Last week, in the run up to Pentecost, I was struck by some of the images used in the readings from the Saints in the Office. I have turned some of them into guided meditations to use with children. Images can be useful as they can go beyond words. Sometimes, in the Spiritual life our experience of God is difficult to explain and we struggle with words. Offering these images to children will mean that they have a store to draw on as they encounter God now and in the future. In each mediation there will be extracts from the reading that inspired each image. This can be omitted for younger children. The first image is of rain.

Close your eyes.

Imagine a dry hillside. It hasn’t rained for a long time. Have a look around you. What can you see?

There is a tree a little way away. Walk towards it. It looks dry and the leaves are drooping. The ground around it is dry.
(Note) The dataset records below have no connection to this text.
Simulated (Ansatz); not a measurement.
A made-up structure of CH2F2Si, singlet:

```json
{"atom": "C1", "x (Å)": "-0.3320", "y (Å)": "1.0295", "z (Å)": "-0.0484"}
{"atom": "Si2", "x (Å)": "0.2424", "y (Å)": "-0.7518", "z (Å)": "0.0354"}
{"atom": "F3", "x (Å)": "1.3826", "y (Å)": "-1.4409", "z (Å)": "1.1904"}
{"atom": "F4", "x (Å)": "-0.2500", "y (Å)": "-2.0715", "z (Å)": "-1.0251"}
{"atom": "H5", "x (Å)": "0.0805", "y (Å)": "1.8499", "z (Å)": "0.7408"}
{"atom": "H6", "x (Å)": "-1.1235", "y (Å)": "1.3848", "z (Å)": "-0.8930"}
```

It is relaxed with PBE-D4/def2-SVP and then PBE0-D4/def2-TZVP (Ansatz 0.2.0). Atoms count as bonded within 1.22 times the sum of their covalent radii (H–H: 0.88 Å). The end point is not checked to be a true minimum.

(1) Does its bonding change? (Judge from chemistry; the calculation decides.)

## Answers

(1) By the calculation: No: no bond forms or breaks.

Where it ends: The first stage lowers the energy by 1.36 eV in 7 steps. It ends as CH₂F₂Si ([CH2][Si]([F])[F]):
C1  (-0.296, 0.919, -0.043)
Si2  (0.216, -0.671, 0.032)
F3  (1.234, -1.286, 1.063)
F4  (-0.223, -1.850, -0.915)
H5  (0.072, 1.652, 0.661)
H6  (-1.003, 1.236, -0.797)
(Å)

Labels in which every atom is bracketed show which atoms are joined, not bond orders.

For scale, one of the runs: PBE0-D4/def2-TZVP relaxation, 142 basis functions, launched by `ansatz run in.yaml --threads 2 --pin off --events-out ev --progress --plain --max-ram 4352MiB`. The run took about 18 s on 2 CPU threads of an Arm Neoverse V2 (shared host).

As you walk, it starts raining.


As you stand in the rain, look at what is happening to the tree. It is changing. As the rain gets harder you might want to stand and get wet or shelter under the tree.


What we see happening to the tree, is like what happens to us when we allow the Holy Spirit to work in our lives.

(For older children: St Cyril of Jerusalem wrote “Like a dry tree which puts forth shoots when watered, the soul bears the fruit of holiness when repentance has made it worthy of receiving the Holy Spirit.”)

As the rain stops, walk down the hillside. There is a garden there. Walk around the garden and look at all the different plants. What is there? Fruit? Vegetables? Flowers? Take some time in the garden.


The rain brings life to all these plants. They are all different. They have different fruits. Yet they all grow in the garden. The Church is like the garden. The Holy Spirit brings about different things in different people, yet we are all part of the Church. Each person brings something unique and special to the Church.

(For Older Children: St Cyril wrote “Water comes down from heaven as rain, and although it is always the same in itself, it produces many different effects, one in the palm tree, another in the vine, and so on throughout the whole of creation. It does not come down, now as one thing, now as another, but while remaining essentially the same, it adapts itself to the needs of every creature that receives it. In the same way the Holy Spirit, whose nature is always the same, simple and indivisible, apportions grace to each man as he wills”)

When you are ready, leave the garden and walk back up the hillside. Then open your eyes.

In true Ignatian tradition, you can always repeat a meditation, not by doing it again but by returning to the image. For example, with this one the following day you might want to return to the tree to see how it has changed over night, or return to the garden maybe to look at a vine growing there. The repetition might be shorter than the original. With older children you might remind them of content of the previous time and give them time to go back to which ever place they want. It is worth taking a little time to try different ways of doing a meditation so that children get used to it. And don’t forget to take time to enjoy it yourself.